Thursday, February 5, 2015
Why so serious?
Kelly,
I'm glad someone else can identify with the serious man, because I'm starting to think I might be one. It's not something I'd have expected considering my major. I love writing and language, I love telling a story, and I love how everything weaves together, so I expected studying rhetorical concepts to be right up my ally. For me I think the distinction between rhetoric and philosophy has become a hangup in my mind. The lines between these thought processes are blurred, but when I try to find out where that blurry line relatively falls, the line seems blurrier still. It's as if the two are apart of the same thought process in spite of being separated schools of thought. They appear to me like twins; one dons a mask and claims difference from his brother. I think perhaps this is the reason that it feels like a fight not to reject this subject and by my own definition, become a Serious man. I'm trying not to do that though. There's the looming fear that being a serious person automatically damns me as a bad student (Pirsig did say phaedrus liked his bad students best, so maybe that's why I've always gotten along with my professors...But I digress).

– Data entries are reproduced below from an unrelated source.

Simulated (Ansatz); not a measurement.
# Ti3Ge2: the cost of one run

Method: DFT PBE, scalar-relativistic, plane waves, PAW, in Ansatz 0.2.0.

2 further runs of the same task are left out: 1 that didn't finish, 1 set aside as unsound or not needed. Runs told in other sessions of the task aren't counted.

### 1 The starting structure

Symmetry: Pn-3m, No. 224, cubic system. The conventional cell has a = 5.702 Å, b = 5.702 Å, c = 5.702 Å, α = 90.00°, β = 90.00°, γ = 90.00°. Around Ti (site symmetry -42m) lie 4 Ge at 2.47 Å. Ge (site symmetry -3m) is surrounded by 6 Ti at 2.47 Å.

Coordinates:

Kelly, I'm impressed in how you defined the rational and narrative paradigm, and I wish I could take an equally elegant stab at it. The paradigm to me is another illusive concept. While I see it as a way of thinking that views life as a primarily story based event while remaining analytical and rational as the story forms, I'm still lost in the point of it all. This is what drives me crazy about philosophy and rhetoric, this unending spinning of concepts and ideas. I hate having questions I can't have answers to, and I find that this is a consistent theme in rhetoric.
I'd also like to mention that I'm interested in what Locke said about words not only being the signs of ideas but also the start of many. Which is an interesting thought. Considering I think in English, it seems very strange to consider what sort of thought process (if any) we could have without a language to express them. While Locke wasn't saying that these are the only roots of thought, it still felt that without language, thought wouldn't have a leg to stand on. However, don't we think of children as having thoughts before they can communicate properly? Also, would we likewise agree that even though dogs don't know a human language, that they still have minds filled with unique thought?